31 July 2013

The Ins and Outs of Fracking and Underground Waste Injection Wells

Posted by John Freeland

When the Akron Beacon-Journal Online publishes its updated interactive map of active, permitted, and producing oil and gas wells in Ohio, it places another map right below it. The second map shows underground waste injection wells. These two maps belong together because underground injection wells are used to dispose of the polluted flowback water from high volume hydraulic fracturing (fracking) operations.

When thinking about potential for groundwater contamination, hydrofractured oil/gas wells and underground waste injection wells differ in an important aspect. While “frack” wells use pressurized fluids and sand to force open fissures in shale rock, the fluid pressure is released during “flowback.” The ultimate goal of fracking is extraction of valuable hydrocarbons from the shale. Brine usually comes up along with the oil and gas. Extraction reduces the fluid pressure in the rock formation and well casing.

Where does injected waste go?
In the case of waste injection wells, there’s no “flowback” unless there’s a failure. The goal is to push junk down the well and never see it again. Unlike oil/gas frack wells, there’s no reversal in pressure to extract valuable materials from the rock formation receiving the waste. It’s a one-way trip down the well with the very real potential of building up pressure as more waste is injected.

The porous rock formations that are used for deep waste injection contain void spaces that are usually filled with saline water. Usually, the deeper one samples groundwater, the saltier it gets. Saltier water is more dense than less salty water.

The groundwater mostly found in deep injection formations is unfit to drink even prior to the injection of wastes. Information about depth to saline groundwater is available through the USGS and depicted on the generalized map below. According to the map, saline ground water in Ohio is found at less than 500-feet below the ground surface. Utica shale oil/gas wells and deep waste injection wells are thousands of feet deep.

Depth.to.Saline.GW

The problem with the deep saline groundwater isn’t just saltiness. As noted by the USGS, “Saline ground water also may contain some constituents, such as arsenic, elevated radioactivity, and dissolved organic material…”

What worries me about underground waste injection is that the waste is not being injected into a vacuum. In order to get fluid into a rock pore, whatever fluid is already there has to move out. Where does it go?

Earthquakes and New Regulations
A series of twelve small earthquakes (2.1-4.0 on the Richter Scale) within a mile of an injection well in Youngstown, OH has been attributed to frack waste injection.

The Youngstown earthquakes and the follow-up investigation have prompted some new regulations from the Ohio Department of Natural Resources, which is allowed by the EPA to administer the regulatory program for injection wells in the state. One of the provisions is to monitor pressures within the wells and shut them down when maximum allowable pressures are exceeded.

The use of underground injection to dispose of waste has been around since the 1930s. The United States EPA regulates six different classes of injection wells under its Underground Injection Control (UIC) Program. The different classes “are based on similarity in the fluids injected, activities, construction, injection depth, design, and operating techniques.” Details are available at the EPA UIC Program website.

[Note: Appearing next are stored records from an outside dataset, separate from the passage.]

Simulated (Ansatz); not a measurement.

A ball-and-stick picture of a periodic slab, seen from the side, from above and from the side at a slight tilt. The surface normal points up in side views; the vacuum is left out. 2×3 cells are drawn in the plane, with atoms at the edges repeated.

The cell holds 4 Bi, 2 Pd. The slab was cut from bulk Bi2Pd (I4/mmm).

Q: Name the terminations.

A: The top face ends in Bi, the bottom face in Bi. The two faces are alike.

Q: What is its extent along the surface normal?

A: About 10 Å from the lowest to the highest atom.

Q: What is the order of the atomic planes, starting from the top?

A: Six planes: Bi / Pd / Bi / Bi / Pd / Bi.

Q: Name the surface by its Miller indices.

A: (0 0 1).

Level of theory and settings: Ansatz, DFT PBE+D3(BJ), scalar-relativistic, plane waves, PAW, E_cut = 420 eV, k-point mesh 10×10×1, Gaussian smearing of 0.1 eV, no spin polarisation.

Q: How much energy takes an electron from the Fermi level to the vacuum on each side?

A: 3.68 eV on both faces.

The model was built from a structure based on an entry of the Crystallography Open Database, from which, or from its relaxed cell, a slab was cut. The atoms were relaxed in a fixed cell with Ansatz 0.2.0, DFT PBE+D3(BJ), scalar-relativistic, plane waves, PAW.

The wells receiving waste brines from oil and gas production wells are Class II wells. According to the EPA, there are 172,068 such wells in the United States.

Sensitive to regulatory and public concerns, as well as likely rising costs for disposal, energy companies are apparently taking steps to reduce, re-use, and recycle water used for fracking. However, both water supply and waste disposal remain big headaches for the industry.

A joint online effort, called fracfocus.org was started by the Ground Water Protection Council and the Interstate Oil and Gas Compact Commission to provide a registry of information on an individual oil/gas well basis, across the United States.

What the Akron Beacon-Journal publishes is a good start, but I’d like to see more information made available about the underground waste injection wells. Would it be feasible to publicly disclose and make available online a registry including detailed logs of what kinds, when, and how much waste was pumped down a given waste injection well? How often are the wells inspected? Maybe such records exist. I’m still looking.